I’ve been having one of those weeks when the same question repeatedly turns up and this week it has been an old one that never ceases to surprise me. Early in the process of my Brand Discovery programme workshops we get around to defining marketing. Simple you might think, but you’d be surprised. There’s no lack of confidence behind the answers I get, but there are some very weird ideas!
The most common problem is that people – and remember the people I am talking to are supposed to be marketers so they should have this well and truly sorted – confuse marketing and marketing communication. Of course communication is a critical component of marketing, but it’s by no means the whole deal and if that’s your universe then not only is life going to be difficult and boring you won’t actually achieve much.
The other popular misconception is that marketing and sales are the same thing. We see the mistake made every day in recruitment ads. but just because some half-wit, or even a few of them don’t know their arses from their elbows doesn’t make it any less of a crime to agree with them. A crime, by the way, for which I believe perpetrators should be strung up by their delicate body parts and flogged with a copy of one of those marketing tombs that these people have on their bookshelf, but none of them (apparently) read!
You know what I mean. Read beyond the headline of an ad. for a marketing manager and the text describes a sales job. Yes, sales are a component of marketing, but they are just another bus-stop on the scenic route to profit. Marketing is far broader and more complex than sales.
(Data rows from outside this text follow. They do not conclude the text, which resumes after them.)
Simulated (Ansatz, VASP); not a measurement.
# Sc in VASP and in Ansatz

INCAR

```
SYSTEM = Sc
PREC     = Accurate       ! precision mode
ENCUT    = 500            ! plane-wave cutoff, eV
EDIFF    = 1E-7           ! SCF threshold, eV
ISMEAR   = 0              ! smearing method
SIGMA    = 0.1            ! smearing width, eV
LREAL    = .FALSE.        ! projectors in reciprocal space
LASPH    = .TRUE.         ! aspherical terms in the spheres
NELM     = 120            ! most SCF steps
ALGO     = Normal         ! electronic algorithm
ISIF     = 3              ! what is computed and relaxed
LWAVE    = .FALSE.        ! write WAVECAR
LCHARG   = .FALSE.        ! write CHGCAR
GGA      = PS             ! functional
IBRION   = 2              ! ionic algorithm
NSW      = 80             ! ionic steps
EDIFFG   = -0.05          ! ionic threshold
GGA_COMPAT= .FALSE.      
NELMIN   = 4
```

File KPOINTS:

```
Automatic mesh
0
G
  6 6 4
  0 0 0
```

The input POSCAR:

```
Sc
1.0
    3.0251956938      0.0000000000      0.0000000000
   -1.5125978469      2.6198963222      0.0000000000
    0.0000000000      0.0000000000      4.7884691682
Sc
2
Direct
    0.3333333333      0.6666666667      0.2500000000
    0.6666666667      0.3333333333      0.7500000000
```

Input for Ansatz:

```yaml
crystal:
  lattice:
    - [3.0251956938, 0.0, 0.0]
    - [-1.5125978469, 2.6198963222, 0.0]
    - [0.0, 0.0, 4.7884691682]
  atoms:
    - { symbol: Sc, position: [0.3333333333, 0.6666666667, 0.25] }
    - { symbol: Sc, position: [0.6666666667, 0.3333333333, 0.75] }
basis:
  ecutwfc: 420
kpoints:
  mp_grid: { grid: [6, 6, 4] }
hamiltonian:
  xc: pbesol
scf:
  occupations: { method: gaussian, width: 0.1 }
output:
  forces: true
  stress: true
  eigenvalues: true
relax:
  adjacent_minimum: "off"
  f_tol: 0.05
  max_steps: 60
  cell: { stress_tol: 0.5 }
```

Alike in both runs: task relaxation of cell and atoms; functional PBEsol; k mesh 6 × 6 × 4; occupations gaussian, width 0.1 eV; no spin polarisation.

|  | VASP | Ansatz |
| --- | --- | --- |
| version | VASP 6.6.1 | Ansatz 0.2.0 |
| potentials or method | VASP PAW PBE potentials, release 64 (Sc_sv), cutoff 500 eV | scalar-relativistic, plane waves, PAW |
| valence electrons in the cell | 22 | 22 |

If you Google definitions of “marketing” you’ll see the same mistakes time and again, but the dictionary definition and the one that thankfully you’ll come up with most frequently goes something like this:
“Marketing is the process of generating profit by identifying and leveraging an organisation’s resources to satisfy consumer needs.
Simple isn’t it? Well, yes and no. Its succinct for sure, but the implications are complex. Looking at it like this (which I absolutely believe is the correct definition – that’s why I wrote it!) it’s instantly obvious that marketing plays a part in every function within any organisation. Its about designing products and service offers that you can deliver using the resources at your disposal and which satisfy consumer needs, making sure that they are available and at the right price and telling potential customers about it and more.
While you are doing this you get to understand more about customers, competitors and market trends, which helps you identify your weaknesses (wrong manufacturing equipment, poor distribution and my favourite, people and recruitment etc.) and fix them, adding new people, resources and changing practices and structures. So, though this might sound like heresy to some people, marketing is well and truly a part of operations, distribution, manufacturing and recruitment for a start.
This same insight also enables marketers to understand the relevance of the product offer and define how to improve that too so (perhaps less radically) marketing involves a contribution to product design.
Even when you have the right product, life is such that there are probably a dozen alternative and equivalent products for consumers to choose from in their local store – Hey, I didn’t say this was easy! – and that’s where brands come in. Sure, you can begin to create an emotional differentiation in the cosmetics and packaging of your product – ask Philips Apple, Sony, Harley Davidson and pretty well all the auto manufacturers about this. However, that’s only a small step in the direction of branding and brand development and I’m not going to explain more – That’s what I get paid for!
In the “making sure you can deliver it …” department we get into internal marketing, which involves training and therefore brings HR into the equation. This is another of my favourite areas and one in which I think pretty well every business I see is under-performing. Delivery not only concerns the physical delivery of a product, but embraces the delivery of the emotional promise inherent in every brand. OK, you’ve heard me say this before, but its where most organisations slip up so I make no apologies for repeating myself.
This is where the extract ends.